Finding a way to get hard PC'd boolits from regular COWW alloy

fiver

Well-Known Member
but if the base is pulling heat from the nose faster than it's giving it up to the ice, the time frame for it to cool is pretty inconsequential [wow spelled that right first try] if the goal is to have a softer nose and a harder base.
 

358156 hp

At large, whereabouts unknown.
I found out later that Marshall Stanton of Beartooth Bullets went down this path several years before us. His approach was slightly different than mine, but his results were wayyy different. I've been meaning to try repeating his efforts with certified alloys to see if I could find out why his efforts were so much more successful than mine, but I ended up powdercoating softer hollowpoint bullets, and got the results I was originally looking for so I blew off the project entirely. Here's Marshalls article on what he termed "Quench Anneal" http://www.beartoothbullets.com/tech_notes/archive_tech_notes.htm/35

I used to practically live on the Beartooth forums, but fell out of it several years ago and never really reconnected. We had some really wild discussions back then.
 

Ian

Notorious member
Ice water will, if anything, make the noses even harder.

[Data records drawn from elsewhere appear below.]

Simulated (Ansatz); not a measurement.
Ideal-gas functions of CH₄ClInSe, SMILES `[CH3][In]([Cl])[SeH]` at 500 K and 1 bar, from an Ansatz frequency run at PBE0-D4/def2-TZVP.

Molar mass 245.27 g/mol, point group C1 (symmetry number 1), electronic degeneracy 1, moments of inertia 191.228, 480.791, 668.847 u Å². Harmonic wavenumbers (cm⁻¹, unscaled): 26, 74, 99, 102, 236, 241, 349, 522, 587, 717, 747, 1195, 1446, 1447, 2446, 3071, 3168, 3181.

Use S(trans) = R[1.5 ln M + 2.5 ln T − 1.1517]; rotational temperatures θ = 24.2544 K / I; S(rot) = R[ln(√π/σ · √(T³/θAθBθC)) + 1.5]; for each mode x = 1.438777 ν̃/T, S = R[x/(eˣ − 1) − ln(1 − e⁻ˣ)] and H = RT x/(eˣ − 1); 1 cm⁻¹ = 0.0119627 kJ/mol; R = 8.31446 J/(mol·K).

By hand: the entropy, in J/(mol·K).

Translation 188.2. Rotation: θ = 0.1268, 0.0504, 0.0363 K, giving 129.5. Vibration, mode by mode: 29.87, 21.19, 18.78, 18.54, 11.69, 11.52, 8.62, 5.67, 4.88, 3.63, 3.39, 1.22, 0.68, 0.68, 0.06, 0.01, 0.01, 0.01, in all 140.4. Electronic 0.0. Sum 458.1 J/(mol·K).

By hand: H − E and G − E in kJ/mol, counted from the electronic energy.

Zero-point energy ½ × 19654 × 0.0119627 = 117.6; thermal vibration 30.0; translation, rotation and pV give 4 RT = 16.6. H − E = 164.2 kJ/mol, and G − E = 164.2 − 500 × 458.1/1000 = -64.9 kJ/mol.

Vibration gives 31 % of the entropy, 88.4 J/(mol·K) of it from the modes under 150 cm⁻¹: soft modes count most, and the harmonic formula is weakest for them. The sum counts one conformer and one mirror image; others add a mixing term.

Stanton's success hinged on a heat sink supplying energy to the noses until the system equalized. Without a heat sink, we would have better luck quenching the front half of the bullets in warm water. I found it interesting that Stanton experienced tremendous "scatter" in the hardness numbers from week 2-6, as I found the same thing and was virtually unable to make meaningful determinations until about two months, when everything settled down and the results were uniform and distinct.
 

358156 hp

At large, whereabouts unknown.
I used water that was slightly chilled. I left a bottle of water in the fridge for an hour before using. My plan was to start the bases off cool, then remove the bullets from the quench fairly quickly, after about a minute or so and let them finish air cooling with my heat sink in place, which was used in the opposite manner than one might expect by its name.
 

popper

Well-Known Member
Read the beartooth article, "This assures that the bullets will temperature stabilize at 460˚F and soak for at least one hour. Upon completion of the soak time, the basket of bullets is quickly removed from the oven and placed in the quenching pan and the insulating cap is placed over the aluminum-annealing block. See Figure 2. This allows for a 1 1/2 hour cool down period. " I'm talking just a few seconds, then air cool. That is the difference. Thermal conductivity of lead is very low, time it takes for heat to travel through lead. Bullet is a heat tank, extracting from one end depletes the other end but the process is relatively slow, not like a water tank.
The article does indicate that the terminal results would be desirable.
The other solution would be to quench the entire bullet, then use a heated plate to anneal the nose.
 

Ian

Notorious member
I'm talking just a few seconds, then air cool. That is the difference. Thermal conductivity of lead is very low, time it takes for heat to travel through lead. Bullet is a heat tank, extracting from one end depletes the other end but the process is relatively slow, not like a water tank.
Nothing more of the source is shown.